Boys Don't Cry Review

by Scott Renshaw (renshaw AT inconnect DOT com)
March 25th, 2000

BOYS DON'T CRY
(Fox Searchlight)
Starring: Hilary Swank, Chloe Sevigny, Peter Sarsgaard, Brendan Sexton III, Alison Folland, Alicia Goranson.
Screenplay: Kimberly Peirce and Andy Bienen.
Producers: Jeffrey Sharp, John Hart, Eva Kolodner and Christine Vachon. Director: Kimberly Peirce.
MPAA Rating: R (profanity, sexual situations, nudity, drug use, adult themes)
Running Time: 114 minutes.
Reviewed by Scott Renshaw.

    It took five months for BOYS DON'T CRY finally to make its way to Utah. Five months of bumped release dates (at least partially due to an attitude, voiced by an unnamed Fox Searchlight representative, that "gay films don't play there"). Five months of growing hype over the remarkable transformation in the performance of Hilary Swank, who became a Best Actress nominee as expected. Five months of building expectations for one of the best-received independent films of the year, based on a compelling true story. And after five months, plenty of opportunity for the film itself to fall dangerously short of everything I wanted it to be.
    BOYS DON'T CRY is not a great piece of film craftsmanship. It's a performance showcase, and a very effective one. The surprise, however, is that the real showcase performance isn't the most talked-about one. Swank stars as Teena Brandon, a native of Lincoln, Nebraska whose sexual identity has always been a source of trouble for her. After numerous run-ins with the law and fellow residents outraged by her behavior, Teena flees Lincoln for the small town of Falls City. There she re-invents herself as Brandon Teena, a young man travelling through town who falls in with a group of aimless young people, including ex-cons John Lotter (Peter Sarsgaard) and Tom Nissen (Brendan Sexton III) and John's sort-of-girlfriend Lana Tisdel (Chloe Sevigny). Brandon instantly becomes attracted to Lana, and finds her receptive to his interest. But secrets have a way of coming out, and when they do, Brandon faces dangerous repercussions.

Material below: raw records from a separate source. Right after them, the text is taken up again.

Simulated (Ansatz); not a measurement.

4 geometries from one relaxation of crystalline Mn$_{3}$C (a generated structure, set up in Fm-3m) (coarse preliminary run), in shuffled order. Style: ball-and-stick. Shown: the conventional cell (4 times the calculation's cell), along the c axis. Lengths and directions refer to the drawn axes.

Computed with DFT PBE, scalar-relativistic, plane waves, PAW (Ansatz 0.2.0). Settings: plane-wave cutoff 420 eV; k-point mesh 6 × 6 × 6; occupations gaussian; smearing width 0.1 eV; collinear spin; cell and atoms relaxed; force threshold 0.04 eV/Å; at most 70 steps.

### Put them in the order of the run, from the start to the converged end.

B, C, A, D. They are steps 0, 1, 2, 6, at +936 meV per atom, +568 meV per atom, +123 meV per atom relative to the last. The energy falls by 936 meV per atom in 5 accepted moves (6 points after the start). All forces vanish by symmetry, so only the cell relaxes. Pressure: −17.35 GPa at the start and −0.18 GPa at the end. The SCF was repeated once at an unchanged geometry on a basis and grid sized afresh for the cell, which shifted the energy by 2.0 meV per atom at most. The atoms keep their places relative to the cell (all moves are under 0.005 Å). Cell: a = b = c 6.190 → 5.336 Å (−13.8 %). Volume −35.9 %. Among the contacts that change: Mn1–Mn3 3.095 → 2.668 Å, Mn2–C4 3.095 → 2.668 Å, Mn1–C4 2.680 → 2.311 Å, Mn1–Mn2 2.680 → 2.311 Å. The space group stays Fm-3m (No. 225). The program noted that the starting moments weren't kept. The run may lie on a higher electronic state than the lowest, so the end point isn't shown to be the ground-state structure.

    At the center of the story, of course, is the mystery of Brandon/Teena -- who he was, how so many people were fooled, what Brandon's transformation represented as both threat and promise to the other people involved in the story. Swank's physical performance is superb, made even more effective by co-writer/director Kimberly Peirce's decision to introduce Brandon already in male guise so the switch doesn't become a showy trick. But it's hard not to be more impressed with the physical performance than with what's going underneath it. There are moments when you see the awkwardness of a girl trying to be one of the guys, and moments in the harrowing final half hour when you see her peering in terror through the cracks in her reality. More often, Brandon is an enigmatic catalyst. It seems as though Peirce is more interested in what Brandon stands for than in the person that was Brandon Teena.
    The upside to that perspective is that one of those people is Lana, played with unnerving effectiveness by Chloe Sevigny. Lana is in her way a more fascinating character than Brandon -- she engages in just as much self-delusion, but her motivations are more complex. Sevigny plays the small town girl with a dissolute resignation that gradually becomes faint hope for a better life. It's the sort of role most actresses would play initially with hard-edged bluster before unveiling the heart of gold beneath; Sevigny shows a slightly different perspective of Lana every time she turns around.

    Sevigny is part of a superb supporting cast, with Sarsgaard and Sexton similarly refusing to play their parts for easy interpretation. The entire milieu of the Falls City youth has a heartbreaking genuineness to it -- particularly noteworthy is how Lana's mother becomes "Mom" to everyone in their desperation for any family relationship -- and Peirce does a fine job of using Brandon to explore the effect of a nonconformist on a place where reality is assumed to be static. It's the idea that Peirce uses Brandon at all that dampens the power of BOYS DON'T CRY, however. The chilling resolution and wonderful supporting performances make it easy to recommend BOYS DON'T CRY. I only wish that five months of focus on Hilary Swank hadn't led me to expect it would be the story of Brandon Teena.

    On the Renshaw scale of 0 to 10 gender blenders: 7.